They join four more 2017 honourees:
* Brigitte Hæntjens, 65: Award-winning French-born Canadian theatre director and pioneer, "known for her dazzlingly original, avant-garde productions and her thoughtful and poetic approach to contemporary theatre practice … Her remarkable achievements as a stage director stand alongside her outstanding work as a leader of major arts institutions. She is an iconic figure in the theatre community, and her contribution to Canada's cultural profile is immense."
* Yves Sioui Durand, 65: Founder of the first Quebecois Aboriginal theatre company, writer, director and trailblazer who, "has become known for his transcultural exploration of the contemporary Aboriginal experience through richly allegorical mythology … His artistic creativity updates an age-old cultural legacy for a contemporary audience while respecting ancestral codes, and as an artist, he believes passionately in the reconstruction of Aboriginal cultures through art."

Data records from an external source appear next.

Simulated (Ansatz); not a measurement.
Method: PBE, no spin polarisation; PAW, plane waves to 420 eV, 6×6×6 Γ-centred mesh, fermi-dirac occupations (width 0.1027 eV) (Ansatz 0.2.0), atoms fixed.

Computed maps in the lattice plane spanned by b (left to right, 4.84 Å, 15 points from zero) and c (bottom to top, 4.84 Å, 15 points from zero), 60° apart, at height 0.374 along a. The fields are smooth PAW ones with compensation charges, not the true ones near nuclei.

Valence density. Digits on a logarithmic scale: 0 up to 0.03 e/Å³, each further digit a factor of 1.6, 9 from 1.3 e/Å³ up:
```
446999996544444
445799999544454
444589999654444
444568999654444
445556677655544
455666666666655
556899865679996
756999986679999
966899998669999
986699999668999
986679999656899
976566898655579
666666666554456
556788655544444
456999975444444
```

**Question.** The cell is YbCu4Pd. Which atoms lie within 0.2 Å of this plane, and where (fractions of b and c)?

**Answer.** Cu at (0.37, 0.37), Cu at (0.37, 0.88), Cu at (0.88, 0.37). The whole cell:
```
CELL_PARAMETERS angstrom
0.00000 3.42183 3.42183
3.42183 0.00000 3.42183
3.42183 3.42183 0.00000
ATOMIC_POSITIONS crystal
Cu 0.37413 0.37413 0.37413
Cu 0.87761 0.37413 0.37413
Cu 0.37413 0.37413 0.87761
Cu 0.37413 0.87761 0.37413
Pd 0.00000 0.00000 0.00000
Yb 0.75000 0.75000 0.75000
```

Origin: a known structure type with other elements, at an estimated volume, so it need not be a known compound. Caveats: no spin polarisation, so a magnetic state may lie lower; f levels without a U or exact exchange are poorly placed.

* Jean Beaudin, 78: Celebrated Quebecois film and television writer/director who "has delighted film and television audiences throughout his career … From his early days at the National Film Board to his monumentally successful historical film dramas and TV series, his work stands out for its authenticity, simplicity and visual beauty, and has been instrumental in transmitting our cultural heritage and shaping a distinctive voice in Quebec and Canadian cinema."
* William H. Loewen, 87: Manitoba-based philanthropist and volunteer, the 2017 recipient of the Ramon John Hnatyshyn Award for Voluntarism in the Performing Arts, who "has provided leadership, direction and financial support to the performing arts for over three decades. A passionate music lover, he has a close association with the Winnipeg Symphony Orchestra, to which he and his wife Shirley have donated over a million dollars through the W.H. & S.E. Loewen Foundation."
A statement this morning by the CEO and director of the Canada Council for the Arts, Simon Brault, called the 2017 laureates, "among the world's finest and best-loved performing artists. As Canadians, we are extremely proud of them and share in their success as they reflect Canada's boundless creative spirit and its enduring impact on audiences around the world."